In "Life in the Iron Mills," whom do you sympathize with more: Deborah or Hugh? Why?
The author shows both characters as having a number of negative factors operating in their lives, which makes it is difficult to rank their relative situations. Both Deborah and Hugh commit crimes, but Hugh receives a much harsher sentence. Deborah serves a short sentence and, after her release, seems to find a peaceful, meaningful existence. Hugh, in contrast, despairs upon receiving a long sentence, which leads to his taking his own life.
Deborah apparently steals money because she is motivated by her love for Hugh. Believing in his talent as an artist, she hopes to enable him to leave the oppressive, dangerous work behind. She earns sympathy based on altruistic motives, but the reader may wonder if she is trying to buy his love with these ill-gotten gains.

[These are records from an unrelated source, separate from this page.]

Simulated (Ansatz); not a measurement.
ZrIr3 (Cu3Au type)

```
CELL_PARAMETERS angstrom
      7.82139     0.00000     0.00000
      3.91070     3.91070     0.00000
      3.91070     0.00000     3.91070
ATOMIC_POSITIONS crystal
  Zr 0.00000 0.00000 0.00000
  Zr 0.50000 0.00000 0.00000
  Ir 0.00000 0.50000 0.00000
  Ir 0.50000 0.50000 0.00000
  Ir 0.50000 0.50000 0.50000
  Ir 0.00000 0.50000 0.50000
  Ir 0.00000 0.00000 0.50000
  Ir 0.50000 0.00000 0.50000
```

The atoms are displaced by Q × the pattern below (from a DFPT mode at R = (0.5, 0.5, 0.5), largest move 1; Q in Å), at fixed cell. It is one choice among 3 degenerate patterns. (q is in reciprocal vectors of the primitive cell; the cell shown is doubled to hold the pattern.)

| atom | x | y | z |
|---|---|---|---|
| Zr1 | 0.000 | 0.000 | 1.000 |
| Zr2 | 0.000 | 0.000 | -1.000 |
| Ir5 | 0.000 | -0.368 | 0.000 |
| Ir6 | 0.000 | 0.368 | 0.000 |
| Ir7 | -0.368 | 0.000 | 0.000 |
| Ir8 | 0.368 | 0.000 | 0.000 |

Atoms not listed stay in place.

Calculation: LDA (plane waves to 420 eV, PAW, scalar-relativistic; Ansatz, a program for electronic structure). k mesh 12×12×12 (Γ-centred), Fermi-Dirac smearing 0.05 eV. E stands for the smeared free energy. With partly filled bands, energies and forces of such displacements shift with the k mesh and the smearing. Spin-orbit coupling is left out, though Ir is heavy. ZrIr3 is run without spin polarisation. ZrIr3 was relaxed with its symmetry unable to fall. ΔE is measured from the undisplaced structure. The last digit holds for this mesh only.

Hugh is not only suffering because of the limits placed on his artistic expression, but also is physically ill with tuberculosis. It is clear that staying in the mills is bad for him in every way and that no easy solution presents itself. Employment is scarce, and the owners have tremendous power. Nevertheless, Hugh accepts the gift from Deborah although he knows that she does not have any money of her own. Through this acceptance, he willingly makes himself an accomplice. While suicide may seems to be an extreme reaction, he would have been aware that remaining incarcerated would ultimately take his life.